1995 an Excellent Year for Waterways Birds
Bird On! News
1st November 1996
Members of the British Trust for Ornithology have been monitoring the breeding population of our waterway birds for 22 years. The results for the 1995 survey show that they did very well indeed with 18 of the 20 species increasing - eight of them significantly - and only one declined significantly. This was the Common Sandpiper whose population is at its lowest level on record.
The survey involves mapping territories beside rivers and canals each year on study plots. The results can then be compared directly to estimate the national change in numbers. Almost 450 kms were mapped in 99 plots for the comparison between 1994 and 1995. The most widespread bird was the Mallard on 97 of the plots but, with 2107 pairs counted, there were less counted than colonial Sand Martins found on only 22 plots nut numbering 2949.
The significant increases were recorded for Mallard (up15%), Tufted Duck (+36%), Moorhen (+13%), Coot (+9%), Kingfisher (+35%), Sand Martin (+89%), Grey Wagtail (+23%) and Sedge Warbler (+26%). Common Sandpipers declined by 11%.
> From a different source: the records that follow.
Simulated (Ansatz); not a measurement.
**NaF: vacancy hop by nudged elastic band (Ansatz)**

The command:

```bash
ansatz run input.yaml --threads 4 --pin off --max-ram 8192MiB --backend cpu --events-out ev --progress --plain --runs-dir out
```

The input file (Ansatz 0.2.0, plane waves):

Two of the biggest increases, of Sand Martin and Sedge Warbler concerned birds which are summer migrants and spend their winters just South of the Sahara. Other species which stay at home for the winter will have benefited from the run of mild winters. These results are excellent news not just for dedicated bird watchers but also for all the people who enjoy walking along rivers and canals and enjoying the wildlife. However there are still concerns about long term changes of some species - for instance the Yellow Wagtail population is at a very low level and Reed Buntings are not increasing even after mild winter weather.